Firearms, Traps, and Tools of the Mountain Men by Carl P. Russell
Author:Carl P. Russell
Format: epub
Publisher: Skyhorse Publishing (Perseus)
Published: 2011-03-15T04:00:00+00:00
The episode of theft and chastisement seemed to pass as experiences of no great moment to these Kelawatset Indians. On July 13, the party of white men proceeded upriver to the Smith River camp, where trading was conducted quietly with another group of 50 or 60 Indians. On July 14, Jedediah Smith with two of his men set out in a canoe to scout out a route for continued travel toward the Willamette. In their absence, about a hundred Kelawatsets entered the camp ostensibly to trade. Suddenly they attacked the scattered and unsuspecting trappers with their axes, murdering all but Arthur Black, who, although wounded, managed to break away from his assailants and escape into the forest.

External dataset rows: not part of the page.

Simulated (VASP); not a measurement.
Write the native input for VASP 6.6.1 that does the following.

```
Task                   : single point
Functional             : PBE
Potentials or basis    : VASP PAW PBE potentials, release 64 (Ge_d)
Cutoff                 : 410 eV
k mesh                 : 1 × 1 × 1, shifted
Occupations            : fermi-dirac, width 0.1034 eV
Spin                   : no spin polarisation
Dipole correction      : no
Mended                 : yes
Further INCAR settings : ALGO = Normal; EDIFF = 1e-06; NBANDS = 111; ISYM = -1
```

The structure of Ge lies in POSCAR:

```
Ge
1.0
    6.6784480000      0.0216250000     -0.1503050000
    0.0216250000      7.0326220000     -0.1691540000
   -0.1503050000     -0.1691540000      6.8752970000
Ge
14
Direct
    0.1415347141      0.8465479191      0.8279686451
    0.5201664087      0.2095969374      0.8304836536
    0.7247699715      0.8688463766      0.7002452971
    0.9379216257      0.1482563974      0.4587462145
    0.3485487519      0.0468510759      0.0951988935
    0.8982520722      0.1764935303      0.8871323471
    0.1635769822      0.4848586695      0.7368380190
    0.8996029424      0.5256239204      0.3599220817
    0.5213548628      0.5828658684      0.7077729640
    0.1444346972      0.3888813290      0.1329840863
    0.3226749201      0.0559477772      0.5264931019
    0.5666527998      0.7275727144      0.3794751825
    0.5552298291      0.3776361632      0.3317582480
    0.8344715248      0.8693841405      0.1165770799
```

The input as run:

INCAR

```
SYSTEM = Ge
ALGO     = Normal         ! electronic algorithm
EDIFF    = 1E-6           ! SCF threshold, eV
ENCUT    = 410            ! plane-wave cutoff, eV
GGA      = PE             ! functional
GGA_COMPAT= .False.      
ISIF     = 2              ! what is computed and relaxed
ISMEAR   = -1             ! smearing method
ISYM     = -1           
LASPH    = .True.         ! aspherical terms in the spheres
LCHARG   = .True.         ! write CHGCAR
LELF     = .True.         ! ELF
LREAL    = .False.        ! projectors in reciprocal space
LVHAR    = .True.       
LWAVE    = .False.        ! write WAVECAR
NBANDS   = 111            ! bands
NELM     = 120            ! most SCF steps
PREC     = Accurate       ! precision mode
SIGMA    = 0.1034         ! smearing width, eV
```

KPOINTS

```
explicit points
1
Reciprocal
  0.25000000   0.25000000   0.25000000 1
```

Smith and his two companions returned in their canoe to the vicinity of their camp shortly after the massacre. They, too, were fired upon by the Kelawatsets, but they quickly moved to the riverbank opposite the concealed savages. As had Black, Smith and his men fled to the coast and by dint of great effort and some good luck–in the form of Indian guidance–made their way to Fort Vancouver, where John McLoughlin, Hudson’s Bay Company Factor, gave them every succor and ordered an expedition to recover Smith’s properties stolen by the Kelawatsets.291 In the course of the search for the widely distributed beaver pelts, horses, and other loot, Hudson’s Bay Company officials recovered the precious journals of Harrison and Smith and obtained and recorded some significant testimony given by Indian participants in the massacre. In essence, they learned that by forcing the return of the stolen ax on July 12, “Jedediah had humbled a chief of the Kelawatsets, and this man now plotted vengeance. Fuming over his disgrace, back to the Kelawatset camp went this Indian. For a long time he harangued his fellows, urging them to fall on the white strangers and wipe out the memory of the shame that had been put upon him.” 292 The “wiping out” was accomplished almost entirely through the murderous use of axes.
This particular horror story is not exactly duplicated in the mountain man’s ax saga, but it finds numerous parallels beginning with the Tonquin disaster in 1811 and continuing with lesser consequences in most of the mountain man’s territory throughout the years of his dominance, up until and including the Whitman massacre in 1847.